Extraction of the LRU 52 from the backplane assembly 54 involves loosening the captive screw 28 of the wedge lock assembly 6 of each fastener assembly 2 to loosen the wedges 26, then engaging the first ramp 16 of the insertion-extraction tool 4 of each respective fastener assembly 2 onto one of the extractor brace tabs 62, and then giving the insertion-extraction tool 4 a half-turn anticlockwise, in the case of the first embodiment of the fastener assembly 2, or a quarter-turn, in the case of the second embodiment of the fastener assembly 2, to pull the LRU 52 out of the connectors 58 of the backplane assembly 54.

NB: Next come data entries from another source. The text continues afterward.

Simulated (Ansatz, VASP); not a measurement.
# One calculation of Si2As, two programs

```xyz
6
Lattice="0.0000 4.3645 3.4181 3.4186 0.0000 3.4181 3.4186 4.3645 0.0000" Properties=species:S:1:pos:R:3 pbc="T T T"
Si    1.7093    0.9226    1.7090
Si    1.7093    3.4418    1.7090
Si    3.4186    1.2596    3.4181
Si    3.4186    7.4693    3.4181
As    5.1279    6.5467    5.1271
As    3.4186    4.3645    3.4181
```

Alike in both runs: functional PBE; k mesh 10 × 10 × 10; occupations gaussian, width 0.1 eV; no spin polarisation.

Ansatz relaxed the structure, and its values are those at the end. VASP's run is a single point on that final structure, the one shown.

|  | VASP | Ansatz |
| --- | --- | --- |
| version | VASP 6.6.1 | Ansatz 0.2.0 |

The described embodiments as set forth herein represent only some illustrative implementations of the invention as set forth in the attached claims. Changes and substitutions of various details and arrangement thereof are within the scope of the claimed invention.

Claims

1. A fastener assembly, comprising:

an insertion-extraction tool comprising a lever with a sleeve passing through one end from a front surface to a back surface and protruding from the back surface, a first ramp that circumscribes about one-half of the sleeve and a second ramp that circumscribes about one-half of the sleeve opposite the first ramp, the first ramp with a ramped surface that faces away from the back surface of the lever and the second ramp with a ramped surface that faces toward the back surface of the lever; and

a wedge lock assembly comprising multiple wedges and a captive screw passing there through, the captive screw having a shank that passes through the sleeve of the insertion-extraction tool and a head on the distal end of the shank adjacent to the front surface of the lever of the insertion-extraction tool.

2. The fastener assembly of claim 1, wherein the ramped surfaces of the first ramp and the second ramp of the insertion-extraction tool each have a continuous inclined surface that circumscribes about one-half of the sleeve.

3. The fastener assembly of claim 1, wherein the ramped surfaces of the first ramp and the second ramp of the insertion-extraction tool each have a discontinuous inclined surface that circumscribes about one-quarter of the sleeve.

4. The fastener assembly of claim 1, wherein the first and second ramps of the insertion-extraction tool are on opposite ends of the sleeve.

5. The fastener assembly of claim 1, wherein the head of the captive screw of the wedge lock assembly mates the front surface of the lever of the insertion-extraction tool.

6. The fastener assembly of claim 5, wherein the captive screw is captive to the sleeve of the insertion-extraction tool.

7. The fastener assembly of claim 1, wherein rotation of the captive screw of the wedge lock assembly shifts the position of the multiple wedges of the wedge lock assembly.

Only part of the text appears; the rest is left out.